Sometimes I wish I had returned to Damanhur
It’s been nearly two years since I was a New Life Citizen in Damanhur. The experience changed my life. As an older person seeking a new vision, I felt a renewed sense of purpose during my three months in the community. I even considered returning there to live. But instead, I moved across the US, recently relocating from a quiet island in the Pacific Northwest to a progressive city in the Southeast. In Damanhur terms, it was a Game of Life move for sure, shaking myself out of complacency in search of change. So far, it’s been both challenging and inspiring. And not without questions.
Sometimes I wish I had returned to Damanhur instead. Might it have been the better choice? I often wonder that. But then I realize that the question isn’t necessarily where to be at this point, but who to be, and how can I best express my own inner divinity within the greater community of our planet. I don’t have to live in Damanhur in order to participate. Damanhur is alive within me. It’s the creative essence of the place, the ideals, and community of individuals sharing a common purpose that I too share.
When I went to Damanhur, I felt drawn to many aspects of it. Threads of interests, some of which I’d had since childhood, came together into a collection of signs and synchronicities. There’s a writing term called the braided lyrical essay, where you take seemingly unconnected topics and weave them into a poetic story. It can be a combination of fact and fantasy which may or may not have a basic conclusion. But on some other level, the metaphors themselves derive the meaning of the journey. The reader’s imagination is free to fill in the rest, which is perhaps the most important element. It involves a kind of knowing and pervasive sense of mystery. Over time the deeper meaning of the story is revealed, not only to the reader, but to the writer as well.
Damanhur represents my braided lyrical essay. A greater part of my soul still lives there in the synchronic landscape, weaving among the people and acting on the collective vision. This connection keeps me on my path regardless of how rough and aimless it may seem at times. It embodies the narrative of my story in the world.
I have visited Damanhur once since my time as a New Lifer. I hope to return again someday, perhaps even to live. But for now I share the inspiring vision from where I am. The seeds that sprouted in Damanhur can be planted anywhere, in any situation where the threads of my soul braid into a lyrical tale of significance.
Sometimes it takes a bit of temple-digging. And it’s not about finding a buried treasure, it’s about creating it, step by step, chisel by chisel, or like Leonardo Da Vinci when he spoke of liberating an angel from a block of stone. We humans must dig and create our own temples on faith and effort. We are in essence ascending underground and changing the collective soul by illuminating and creating in the depths and folds of former mysteries.

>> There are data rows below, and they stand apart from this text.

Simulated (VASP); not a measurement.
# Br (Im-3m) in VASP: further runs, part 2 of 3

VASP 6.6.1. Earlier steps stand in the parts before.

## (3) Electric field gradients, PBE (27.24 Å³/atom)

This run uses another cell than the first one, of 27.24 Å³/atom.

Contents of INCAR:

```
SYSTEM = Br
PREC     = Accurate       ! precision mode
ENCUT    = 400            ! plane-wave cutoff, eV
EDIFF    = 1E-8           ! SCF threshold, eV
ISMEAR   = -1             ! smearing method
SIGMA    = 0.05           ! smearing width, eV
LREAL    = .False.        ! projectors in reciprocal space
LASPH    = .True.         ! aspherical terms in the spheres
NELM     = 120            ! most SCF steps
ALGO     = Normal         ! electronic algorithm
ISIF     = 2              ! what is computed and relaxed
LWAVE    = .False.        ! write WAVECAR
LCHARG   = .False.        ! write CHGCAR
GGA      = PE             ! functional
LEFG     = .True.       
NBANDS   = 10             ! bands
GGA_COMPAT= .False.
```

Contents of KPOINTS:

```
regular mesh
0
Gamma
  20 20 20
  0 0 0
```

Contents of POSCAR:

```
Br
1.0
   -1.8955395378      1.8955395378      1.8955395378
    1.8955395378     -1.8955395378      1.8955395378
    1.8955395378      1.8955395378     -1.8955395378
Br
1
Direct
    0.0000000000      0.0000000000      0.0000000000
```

This is the light that lives within me and that I hope to share with others. I add my own metaphorical twists and poetic flares, translating the experience the best I can. People can enter freely into different parts of the story, sensing perhaps a glint of their own divinity there. I am a storyteller for a better world as I perceive it to be. What I have learned from my experiences of Damanhur is that we are entering a Renaissance of creative consciousness and that I am excited to be a part of it.